Endless debate has raged on why this individual did this? A crucial debate centers on what kind of sign was this act? Was it reflective of underlying hostility that society, part of society, men, or just some men has for women? It has been used as a basis to call for the abolition of all firearms, just handguns, for teaching women’s studies, general tolerance education and so on. Understanding the particulars of the event, help one determine the meaning of the sign.

The prophet Isaiah was used by God to deliver the most significant prophecy in all of history to the most significant sign of God’s love. Isaiah is considered one of the greatest men of God in the ancient world, a counselor to kings and a writer whose Holy Spirit-inspired OT book is quoted more often in the NT than any other, except Psalms. When our Lord Jesus preached His very first sermon, He chose for His text a passage from this man’s writings.

He was a contemporary to Amos, Hosea, and Micah, each radically devoted to the Lord of Israel and His purposes in the world. But this man is unique among them. He rises to grapple with the troubled times that marked the end of the 8th Century B.C.

What was the trouble that Isaiah confronted in chapter 7? The relationship between Israel in the north and Judah in the south had been fractious since the division of the kingdom in the time of Jeroboam (some 200 years earlier). Judah’s strength had grown under Uzziah, and (Israel) her northern neighbours had every reason to fear a potentially hostile power on the southern borders (Derek Thomas. God Delivers. Welwyn Commentary Series. Evangelical press. 1998. p. 70).

The Arameans had made an alliance with the Israelites in order to create a united front against Assyria. In order to further their goals, they planned to dethrone Ahaz and place their own man (“the son of Tabeel,” 7:6) on the throne in Jerusalem. The prophet and his son Shear-Jashub (whose name signifies the hope that “a remnant will return”) meet Ahaz at the upper pool. Ahaz is shaken by the alliance and needs counsel (7:1–9).

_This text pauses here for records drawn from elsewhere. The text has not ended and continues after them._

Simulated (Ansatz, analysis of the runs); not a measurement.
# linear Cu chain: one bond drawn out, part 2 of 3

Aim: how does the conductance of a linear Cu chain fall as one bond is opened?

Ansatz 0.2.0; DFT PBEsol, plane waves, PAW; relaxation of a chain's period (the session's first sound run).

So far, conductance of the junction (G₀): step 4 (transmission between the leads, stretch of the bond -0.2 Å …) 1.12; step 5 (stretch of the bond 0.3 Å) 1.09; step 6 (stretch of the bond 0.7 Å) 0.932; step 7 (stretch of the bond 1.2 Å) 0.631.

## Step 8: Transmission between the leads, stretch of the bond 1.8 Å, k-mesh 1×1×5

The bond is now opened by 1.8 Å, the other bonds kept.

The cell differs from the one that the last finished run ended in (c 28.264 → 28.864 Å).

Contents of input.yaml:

Isaiah calls on Ahaz to face the crisis from God’s perspective. These two “mighty” kingdoms, Israel and Aram, are nothing more than “two smoldering stubs of firewood” (v. 4). Aram came to an end in 732 B.C. and Assyria exiled Israel in 722 B.C. (Elwell, Walter A.: Evangelical Commentary on the Bible . electronic ed. Grand Rapids : Baker Book House, 1996, c1989, S. Is 7:1).

In the midst of threats and challenges, the message of Isaiah 7 is for us to trust God and know that His promises are sure. The sign in the coming of Immanuel, God with us, is proof that God stands by His promises and cares for His people.